I have to admit that I have mixed reactions when reading this from Stephen Kinzer's article on Paul Kagame and his efforts to advance the reconciliation in Rwanda after the genocide:
Kagame's government has passed laws against disseminating "genocide ideology", meaning views that could inflame communal hatreds. People are supposed to describe themselves only as Rwandan, never as Hutu or Tutsi. Kagame claims these laws are necessary to keep Rwanda back from the abyss of violence. If he enforces them during the political campaign, though, critics will accuse him of suppressing free speech.

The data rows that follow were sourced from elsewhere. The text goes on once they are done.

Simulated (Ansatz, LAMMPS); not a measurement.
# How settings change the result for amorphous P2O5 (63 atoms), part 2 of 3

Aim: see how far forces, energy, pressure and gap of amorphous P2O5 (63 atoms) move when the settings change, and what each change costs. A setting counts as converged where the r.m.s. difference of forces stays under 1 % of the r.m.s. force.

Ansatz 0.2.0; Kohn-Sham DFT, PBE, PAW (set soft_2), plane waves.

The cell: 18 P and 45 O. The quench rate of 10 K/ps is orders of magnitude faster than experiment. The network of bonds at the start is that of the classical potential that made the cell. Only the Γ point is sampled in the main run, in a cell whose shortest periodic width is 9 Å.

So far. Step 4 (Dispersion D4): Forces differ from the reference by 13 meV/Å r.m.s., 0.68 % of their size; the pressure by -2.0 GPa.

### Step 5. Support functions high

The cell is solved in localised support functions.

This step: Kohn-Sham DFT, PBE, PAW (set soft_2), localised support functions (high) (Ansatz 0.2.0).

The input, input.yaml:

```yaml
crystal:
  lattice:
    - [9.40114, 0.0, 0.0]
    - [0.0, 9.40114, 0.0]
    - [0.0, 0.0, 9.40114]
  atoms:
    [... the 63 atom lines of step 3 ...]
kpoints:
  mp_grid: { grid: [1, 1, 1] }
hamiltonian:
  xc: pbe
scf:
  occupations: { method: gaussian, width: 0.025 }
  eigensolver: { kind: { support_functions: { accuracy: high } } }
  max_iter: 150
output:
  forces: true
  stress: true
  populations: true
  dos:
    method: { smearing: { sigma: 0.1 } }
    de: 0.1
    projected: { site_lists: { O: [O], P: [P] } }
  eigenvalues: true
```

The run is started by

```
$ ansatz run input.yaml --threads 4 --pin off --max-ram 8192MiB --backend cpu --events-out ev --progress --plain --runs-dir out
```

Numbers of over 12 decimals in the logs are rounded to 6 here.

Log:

Last month, a Rwandan-born businesswoman who has spent more than a decade in the Netherlands, Victoire Ingabire, arrived in Rwanda and announced that she was a candidate for president. Her party is based abroad and not recognised in Rwanda. According to a UN report (in French), she is supported by leaders of the principal Hutu insurgent group, which is among factions terrorising the eastern Congo.Ingabire's first statements after landing in Rwanda were thinly veiled appeals for Hutu solidarity. "There is no shame in saying I am Hutu or am Tutsi; there's nothing wrong with that," she told one interviewer.
Appealing to ethnic identity this way is illegal. The official press launched a sharp campaign against Ingabire, and her campaign group has been attacked at least once. She has been interrogated by police and warned that she will be arrested if she continues preaching "genocide ideology". Amnesty International responded by accusing the government of "intimidation and harassment".Nonsense, replies President Kagame. He believes western human rights activists underestimate the prospects for a new outbreak of ethnic violence in Rwanda, as well as the danger of allowing ethnically charged speech. "We've lived this life," he said angrily at a news conference. "We've lived the consequences. So we understand it better than anyone from anywhere else."
I am torn for two reasons. I believe that Kagame is right and that the priority had to be on making sure that history didn't repeat itself and that therefore no fighting words lighted up the poudrière. However, I also realize that those are short-term measures which may lead to cover old wounds without leading to healing. I wonder whether it is possible to have reconciliation based solely on the victims' terms especially when they are still a minority as the Tutsis are in Rwanda. I worry about what is going to happen not only really after Kagame, but in more than twenty years for now when it would be less difficult for too many with a tenacious sense of resentment and entitlement not just to deny the severity of the genocide, but to deny its very existence.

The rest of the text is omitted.